But this role-melding trend isn’t limited to the one- or two-person shop. The second force that Pink cites is the need for ever-shorter lead times in a world of permanent whitewater, which is requiring even large, established companies to demand what Pink calls elasticity – or a breadth of skills – of its employees. Companies can no longer afford the delay in responding to external circumstances - market conditions, competitors’ actions, customer expectations - that can result from highly segmented role definitions. And as Pink notes:

“When organizations were highly segmented, roles tended to be fixed. If you were an accountant, you did accounting. You didn’t have to worry about much outside your domain because other people specialized in those areas. The same was true when business conditions were stable and predictable. You knew at the beginning of a given quarter, or even a given year, about how much and what kind of accounting you’d need to do. However, in the last decade, the circumstances that gave rise to fixed skills have disappeared…. What an individual does day to day on the job now must stretch across functional boundaries. Designers analyze. Analysts design. Marketers create. Creators market.” [emphasis added]

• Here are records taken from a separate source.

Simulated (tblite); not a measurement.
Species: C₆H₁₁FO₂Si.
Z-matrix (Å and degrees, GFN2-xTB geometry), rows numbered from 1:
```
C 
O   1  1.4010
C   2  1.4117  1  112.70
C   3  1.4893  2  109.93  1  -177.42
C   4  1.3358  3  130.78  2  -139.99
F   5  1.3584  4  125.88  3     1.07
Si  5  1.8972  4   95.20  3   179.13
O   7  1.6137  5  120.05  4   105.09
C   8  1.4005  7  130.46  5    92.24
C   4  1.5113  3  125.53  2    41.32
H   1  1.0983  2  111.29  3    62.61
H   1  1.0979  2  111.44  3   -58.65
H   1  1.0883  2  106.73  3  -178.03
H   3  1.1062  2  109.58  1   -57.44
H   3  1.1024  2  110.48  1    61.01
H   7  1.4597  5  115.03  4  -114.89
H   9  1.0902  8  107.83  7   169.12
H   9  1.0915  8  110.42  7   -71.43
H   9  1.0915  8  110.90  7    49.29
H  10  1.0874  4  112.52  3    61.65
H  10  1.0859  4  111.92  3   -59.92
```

Or, leaping off my earlier characterization:

Thinkers plan. Planners work. Workers think.

And to add Pink’s conclusion from his observation about “non-sales selling”:

Everybody sells!

REFLECTIONS FOR THE YES! LEADER
Immediately the question comes to mind: Does this trend toward all-roles-in-one-person run against the grain of another trend I’ve frequently discussed in this blog – the notion that people should play to their strengths? Certainly, some people who find themselves expected to play these multiple roles will discover that they’re just not very good at some of them. If they try to follow the strengths-based approach and only do those things they are good at, will the trends that Pink cites make that option tougher to employ?

These are questions I’ll return to at a later time. One thing I do suspect, though, is that there is such a thing as “foundational skills” that every person, no matter his or her role, must be able to play at some level if he or she hopes to achieve anything in the world. And the ability to “move” people – to influence, instruct, engage, etc. - to at least some degree is probably one of those foundational skills. Very few of us could afford to (or I imagine would want to) sit in an ivory tower thinking great thoughts that never filter down to others (even a few) in a way that might change their behavior (even a little). As I continue to read Pink’s book, I’ll be eager to see how he addresses this strain of resistance I’m sure many people have to the idea of being in sales (even the non-selling kind).